Wednesday, April 28, 2010

Anticipation

Right now we're anticipating a series of good things breaking forth on our behalf.

We're headed home to St. Louis, Missouri this weekend to be a part of performing the wedding ceremony for one of spiritual daughters. We've known her since 1992 and have watched the Lord mode and make her into a wonderful woman. We're so proud of her and cannot express how honored we are that she would ask us to conduct the bulk of the wedding ceremony. I hope I can get through it without breaking down and crying.

It's also a special time because my brother and Bishop has asked me to bring the Word of God to our home church congregation. I still remember my last message "Back To the Future" from June of 2004. So it's been six years since we stood in that pulpit to deliver a Word. The Lord has given me something very special to share. I find myself weeping as I prepare.

When I brought this word to our Urban Life Church family, I felt the message was also for my home church. I didn't know when or even IF I would be able to give the Word to my home church family. But God is faithful. I am humbled and I have no axe to grind or targets to hit. I just want to give the Word in purity, love, compassion and in the gentleness of the Holy Spirit.

Our church family has been hurting for a long, long time. We had been, too until the Lord gave me this Word. Ever since then, we have been watching God perform His word and fulfill His promises over our lives.
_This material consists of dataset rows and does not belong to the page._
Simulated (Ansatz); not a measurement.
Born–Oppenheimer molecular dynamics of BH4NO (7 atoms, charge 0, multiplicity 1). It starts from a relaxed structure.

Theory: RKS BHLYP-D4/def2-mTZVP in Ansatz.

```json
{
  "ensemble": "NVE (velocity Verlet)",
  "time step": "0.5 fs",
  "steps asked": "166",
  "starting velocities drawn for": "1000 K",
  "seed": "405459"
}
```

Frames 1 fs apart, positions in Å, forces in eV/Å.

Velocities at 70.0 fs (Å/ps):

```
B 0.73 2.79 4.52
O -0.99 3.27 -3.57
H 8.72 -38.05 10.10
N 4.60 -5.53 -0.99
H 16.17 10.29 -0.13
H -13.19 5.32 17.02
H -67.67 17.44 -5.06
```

I also look forward to spending time with my family. My sisters and brothers, nieces and nephews, and of course, my mom and dad. I miss my family. To be in a community where families are so disconnected and distant, is sooooo painful and disturbing. Everything about this place is completely foreign from my life and upbringing. The first thing on that list is the lack of family connection. So I'm anticipating getting recharged with family.

Last, but not least, I look forward to seeing our spiritual sons and daughters. These are OUR kids. They know us in the Spirit and understand us. How we miss being with and working with people who already know our hearts and who aren't putting us through test to see if we mean what we say, or if we say what we mean. Looking forward to being able to laugh and relax for a minute.

Thursday, April 15, 2010

We've Gone Global

What a pleasant surprise to learn that the website is being viewed from all over the world. It always gets a little discouraging when attendance drops, but the Lord kept nudging me to check the website analytics. So last night, I finally took a look and was absolutely astounded.

It seems the largest amount of hits and page views (outside of America) are coming from the Russian Federation. Now we have a little bit more solid proof that our ministry really is reaching an audience beyond the boundaries of Harrisburg, Pennsylvania and America itself.

I shared this with my family and everyone was just as surprised. It was also a real boost in our morale. So I posted the good news for the intercessors and the church family. I pray that this is a real encouraging bit of news for everyone.

Thursday, April 8, 2010

Going for it

We've officially launched our 'Fruitful Living 4-book Series', the 'What NOW' book, and the 'Love You Still' Book. I'm currently working on the first of at least three 'Kingdom Warriors' books and ready to get going on 'If You Hear Any Noise'.

Among the many reasons God sent us to Harrisburg, I can see that one of them was so we'd have time to write and release these publications. I feel the call and command to finish, so I'll be going for it all through the spring and summer months.

I wish my Bishop had this kind of time to write the scores of books that are inside of him. Man, if people only knew....

My life is in His hands

When I see my wife embracing her mother after so many years of crying because they couldn't even talk to one another, then moving to Harrisburg was worth it.

More and more I'm coming to realize that the primary reason God sent us here was about family. HE used the church planting strategy of our bishop to get us here, but the real reason was that HE was answering a prayer in my mother-in-law's heart.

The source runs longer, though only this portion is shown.